12/07/2017 11:40 EST | Updated 12/07/2017 11:40 EST

Ending Boil-Water Advisories On First Nations Reserves To Cost $3.2B: Parliamentary Budget Officer

The report lays bare the dollars needed for Liberals to meet 2015 promise.

John Woods/CP
A boy from the Shoal Lake 40 First Nation sits on a bridge over a channel on June 25, 2015.

OTTAWA — The parliamentary budget officer estimates it will cost at least $3.2 billion in capital investment to bring First Nations water systems up to the standards of comparable non-Indigenous communities in order to eliminate boil-water advisories by 2020.

The spending watchdog's latest report estimates the cost of updating drinking water systems at $1.8 billion, with another $1.4 billion needed for wastewater treatment and annual operating and maintenance costs of $361 million — $218 million of which would be for drinking water alone.

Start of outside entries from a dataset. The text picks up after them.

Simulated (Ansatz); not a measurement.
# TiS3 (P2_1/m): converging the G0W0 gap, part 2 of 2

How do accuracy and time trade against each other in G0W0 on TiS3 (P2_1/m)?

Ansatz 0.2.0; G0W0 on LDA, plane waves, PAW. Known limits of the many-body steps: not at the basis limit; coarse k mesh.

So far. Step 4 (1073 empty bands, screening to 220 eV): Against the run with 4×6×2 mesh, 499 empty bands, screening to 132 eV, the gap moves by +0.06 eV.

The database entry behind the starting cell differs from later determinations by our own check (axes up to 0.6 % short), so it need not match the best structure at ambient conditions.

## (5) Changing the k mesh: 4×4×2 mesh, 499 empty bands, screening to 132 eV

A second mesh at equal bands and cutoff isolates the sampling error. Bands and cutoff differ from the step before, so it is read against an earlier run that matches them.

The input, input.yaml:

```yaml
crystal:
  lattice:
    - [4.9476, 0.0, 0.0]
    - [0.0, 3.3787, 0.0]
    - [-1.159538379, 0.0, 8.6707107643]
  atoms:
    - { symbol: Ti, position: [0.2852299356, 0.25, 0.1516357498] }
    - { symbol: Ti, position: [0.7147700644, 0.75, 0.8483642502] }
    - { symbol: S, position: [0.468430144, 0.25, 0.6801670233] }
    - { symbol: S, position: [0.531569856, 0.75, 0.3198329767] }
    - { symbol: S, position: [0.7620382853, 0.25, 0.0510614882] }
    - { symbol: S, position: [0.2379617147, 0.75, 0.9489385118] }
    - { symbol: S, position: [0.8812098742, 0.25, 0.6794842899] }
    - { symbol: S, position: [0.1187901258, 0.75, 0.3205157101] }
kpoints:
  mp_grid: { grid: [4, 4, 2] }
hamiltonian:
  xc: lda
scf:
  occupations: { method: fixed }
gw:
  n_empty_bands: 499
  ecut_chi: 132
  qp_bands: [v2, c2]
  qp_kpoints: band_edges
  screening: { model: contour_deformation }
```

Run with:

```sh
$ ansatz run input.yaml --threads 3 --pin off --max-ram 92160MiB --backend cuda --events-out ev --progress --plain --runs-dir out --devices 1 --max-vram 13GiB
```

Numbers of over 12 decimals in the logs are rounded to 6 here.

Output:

The report lays bare the likely dollar figures necessary for the Liberal government to make good on its 2015 campaign promise to eliminate boil-water advisories on reserves within five years.

Grits spending 70 per cent of what's needed

So far, the number of long-term advisories on systems supported by Indigenous Affairs had dropped by just seven — from 77 to 70 — as of the end of July.

The PBO says the total spending by the federal government and others since 2011-12, combined with spending measures announced in the 2016 budget, can only cover 70 per cent of the total investment necessary.

The report cautions that its estimates are sensitive to assumptions about population growth and other demographic factors, as well as a variety of capital investment options.